Carrot Cake
A moist carrot cake with warm spices and a fluffy cream cheese frosting, perfect for celebrations or everyday treats.
Ingredients
Cake
- 2 cups white sugar
- 1 ¼ cups vegetable oil
- 4 large eggs
- 2 tsp vanilla extract
- 2 cups all-purpose flour
- 2 tsp baking soda
- 2 tsp baking powder
- 2 tsp ground cinnamon
- ½ tsp salt
- 3 cups grated carrots
- 1 cups chopped pecans (optional)
Frosting
- 4 cups confectioners' sugar
- 8 oz cream cheese, softened
- ½ cups butter, softened
- 1 tsp vanilla extract
- 1 cups chopped pecans (optional)
Instructions
- Gather all ingredients. Preheat the oven to 350°F (175°C). Grease and flour a 9x13‑inch pan.
- Beat white sugar, vegetable oil, eggs, and 2 teaspoons vanilla together in a large bowl with an electric mixer until well combined.

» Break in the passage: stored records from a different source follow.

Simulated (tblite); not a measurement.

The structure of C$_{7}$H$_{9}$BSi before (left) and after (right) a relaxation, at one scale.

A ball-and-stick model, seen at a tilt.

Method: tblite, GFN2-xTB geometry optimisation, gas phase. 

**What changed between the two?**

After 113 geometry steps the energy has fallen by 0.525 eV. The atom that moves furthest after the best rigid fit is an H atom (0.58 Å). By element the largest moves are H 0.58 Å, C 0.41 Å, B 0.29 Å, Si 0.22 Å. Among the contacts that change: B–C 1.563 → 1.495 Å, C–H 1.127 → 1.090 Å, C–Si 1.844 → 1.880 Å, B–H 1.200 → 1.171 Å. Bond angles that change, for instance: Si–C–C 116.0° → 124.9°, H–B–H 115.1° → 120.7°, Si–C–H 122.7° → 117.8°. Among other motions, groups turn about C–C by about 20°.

- Mix in flour, baking soda, baking powder, cinnamon, and salt; stir in carrots, then fold in 1 cup pecans.
- Pour the batter into the prepared pan.
- Bake in the preheated oven until a toothpick inserted into the center comes out clean, about 40 minutes.
- Cool in the pan for 10 minutes, then turn out onto a wire rack and cool completely.
- Beat confectioners' sugar, cream cheese, butter, and 1 teaspoon vanilla together in a large bowl with an electric mixer until the frosting is smooth and creamy.
- Stir in 1 cup chopped pecans.
- Frost the cooled cake. Serve and enjoy!